Handling Bad Records and Files

When reading data from a file-based data source, Spark SQL faces two typical error cases. First, the files may not be readable (for instance, they could be missing, inaccessible or corrupted). Second, even if the files are processable, some records may not be parsable (for example, due to syntax errors and schema mismatch).

Databricks provides a unified interface for handling bad records and files without interrupting Spark jobs. You can obtain the exception records/files and reasons from the exception logs by setting the data source option badRecordsPath. badRecordsPath specifies a path to store exception files for recording the information about bad records for CSV and JSON sources and bad files for all the file-based built-in sources (for example, Parquet).

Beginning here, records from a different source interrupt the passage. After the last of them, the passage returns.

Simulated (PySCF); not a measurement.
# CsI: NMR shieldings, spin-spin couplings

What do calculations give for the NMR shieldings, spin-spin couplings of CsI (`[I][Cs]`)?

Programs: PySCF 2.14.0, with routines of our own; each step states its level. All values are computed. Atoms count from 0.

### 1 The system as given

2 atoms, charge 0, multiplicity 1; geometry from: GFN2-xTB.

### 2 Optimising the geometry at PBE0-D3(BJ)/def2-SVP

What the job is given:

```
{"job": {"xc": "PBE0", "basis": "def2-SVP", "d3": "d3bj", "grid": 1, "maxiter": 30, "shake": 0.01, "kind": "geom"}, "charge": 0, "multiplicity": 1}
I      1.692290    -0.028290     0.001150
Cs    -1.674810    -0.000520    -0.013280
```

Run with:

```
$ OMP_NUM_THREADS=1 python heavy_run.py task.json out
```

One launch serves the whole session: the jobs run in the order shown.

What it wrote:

In addition, when reading files transient errors like network connection exception, IO exception, and so on, may occur. These errors are ignored and also recorded under the badRecordsPath, and Spark will continue to run the tasks.

The badRecordsPath data source option is supported on Databricks Runtime 3.0 and above.

Examples

Unable to find input file

val df = spark.read
  .option("badRecordsPath", "/tmp/badRecordsPath")
  .parquet("/input/parquetFile")

// Delete the input parquet file '/input/parquetFile'
dbutils.fs.rm("/input/parquetFile")

df.show()

In the above example, since df.show() is unable to find the input file, Spark creates an exception file in JSON format to record the error. For example, /tmp/badRecordsPath/20170724T101153/bad_files/xyz is the path of the exception file. This file is under the specified badRecordsPath director, /tmp/badRecordsPath. 20170724T101153 is the creation time of this DataFrameReader. bad_files is the exception type. xyz is a file that contains a JSON record, which has the path of the bad file and the exception/reason message.

Input file contains bad record

// Creates a json file containing both parsable and corrupted records
Seq("""{"a": 1, "b": 2}""", """{bad-record""").toDF().write.text("/tmp/input/jsonFile")

val df = spark.read
  .option("badRecordsPath", "/tmp/badRecordsPath")
  .schema("a int, b int")
  .json("/tmp/input/jsonFile")

df.show()

In this example, the DataFrame contains only the first parsable record ({"a": 1, "b": 2}). The second bad record ({bad-record) is recorded in the exception file, which is a JSON file located in /tmp/badRecordsPath/20170724T114715/bad_records/xyz. The exception file contains the bad record, the path of the file containing the record, and the exception/reason message. After you locate the exception files, you can use a JSON reader to process them.